# Finding necessary and sufficient condition for $x^3+y^3+z^3+kxyz$ to be divisible by $x+y+z$

My question is that:

Find the necessary and sufficient condition for $x^3+y^3+z^3+kxyz$ to be divisible by $x+y+z$.

I know that answer is $k=-3$, as I know that $x^3+y^3+z^3-3xyz=(x+y+z)(x^2+y^2+z^2-xy-yz-zx)$.

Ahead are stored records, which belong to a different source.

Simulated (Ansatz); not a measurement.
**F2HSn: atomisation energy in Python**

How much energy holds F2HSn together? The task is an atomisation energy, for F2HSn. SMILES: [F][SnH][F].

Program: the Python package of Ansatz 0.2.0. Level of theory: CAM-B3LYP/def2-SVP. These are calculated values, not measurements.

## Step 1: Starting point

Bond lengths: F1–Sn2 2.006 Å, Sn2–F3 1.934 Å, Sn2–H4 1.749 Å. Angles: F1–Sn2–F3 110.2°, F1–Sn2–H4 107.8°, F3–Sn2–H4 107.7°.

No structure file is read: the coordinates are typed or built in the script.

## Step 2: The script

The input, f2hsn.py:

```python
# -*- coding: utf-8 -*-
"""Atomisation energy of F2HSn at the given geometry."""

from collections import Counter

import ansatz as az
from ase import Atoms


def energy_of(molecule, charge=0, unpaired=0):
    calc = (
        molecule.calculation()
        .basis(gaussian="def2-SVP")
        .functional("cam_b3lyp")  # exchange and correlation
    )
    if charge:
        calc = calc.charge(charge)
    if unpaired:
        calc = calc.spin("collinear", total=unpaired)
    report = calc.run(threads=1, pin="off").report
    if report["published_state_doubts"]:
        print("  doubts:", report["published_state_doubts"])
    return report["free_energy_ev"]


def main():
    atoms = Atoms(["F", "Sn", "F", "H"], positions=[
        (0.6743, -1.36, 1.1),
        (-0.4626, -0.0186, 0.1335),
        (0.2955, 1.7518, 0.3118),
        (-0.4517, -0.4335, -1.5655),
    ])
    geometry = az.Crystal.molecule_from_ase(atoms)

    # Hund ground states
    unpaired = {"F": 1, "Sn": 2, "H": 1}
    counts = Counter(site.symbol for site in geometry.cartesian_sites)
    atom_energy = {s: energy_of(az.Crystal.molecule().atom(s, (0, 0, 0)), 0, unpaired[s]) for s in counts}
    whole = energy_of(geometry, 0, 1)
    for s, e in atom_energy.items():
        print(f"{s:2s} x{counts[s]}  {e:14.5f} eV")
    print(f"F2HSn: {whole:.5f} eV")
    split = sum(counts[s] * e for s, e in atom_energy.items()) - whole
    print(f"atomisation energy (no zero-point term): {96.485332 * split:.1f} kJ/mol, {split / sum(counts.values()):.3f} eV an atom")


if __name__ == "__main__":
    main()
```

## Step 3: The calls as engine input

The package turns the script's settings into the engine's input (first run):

But I can't prove that $k=-3$ is also a necessary condition. A mathematical proof is needed.

Thanks.

• We had a jam session with the $k=-3$ case a few years ago. Fun reading IMHO. Some of those answers can be made to work here. Not calling this a dupe. I just feel that these two threads can be read together. Dec 30, 2016 at 11:56
• Since $x^3+y^3+z^3-3xyz$ is divisible by $x+y+z$, $x^3+y^3+z^3+kxyz$ is divisible by $x+y+z$ if and only if their difference $(k+3)xyz$ is divisible by $x+y+z$, hence, either $k+3=0$ or $xyz$ is divisible by $x+y+z$. But $xyz$ is not divisible by $x+y+z$ hence one is left with the condition that $k+3=0$, qed.
– Did
Dec 30, 2016 at 11:58

A low key answer is: We have $x^3+y^3+z^3+kxyz = (3+k)xyz + (x+y+z)(x^2+y^2+z^2-xy-yz-zx)$. Thus this means $(3+k)xyz$ must be divisible to $x+y+z$ for all $x,y,z$ integers. Put $x = y = 1$ we have $(3+k)z$ is divisible to $z+2$, thus you can write $(3+k)z = n(z+2)$, for all $z$ integer. Thus $n = \dfrac{(k+3)z}{z+2} = k+3 - \dfrac{2k+6}{z+2} \in \mathbb{Z}$ for all $z$ integers. Thus $2k+6 = 0 \implies k = -3$ as claimed.

The condition necessary and sufficient for a polynomial $f(x)$ to be divisible by $(x-a)$ is that $f(a)=0$.

Let, $$f(x)=x^3+y^3+z^3+kxyz$$

For this polynomial to be divisible by $x+y+z$, it is necessary and sufficient that $f(-y-z)=0$.

However,

$$f(-y-z)=-(y+z)^3-kyz(y+z)+y^3+z^3=-(k+3)yz(y+z)=0$$

Simplifying it gives us, $k=-3$.

Thus for $x^3+y^3+z^3+kxyz$ to be divisible by $x+y+z$, it is necessary and sufficient that $k=-3$.

• To be divisible by $x+y=z$??? Please check again and edit.
– user371838
Dec 30, 2016 at 11:55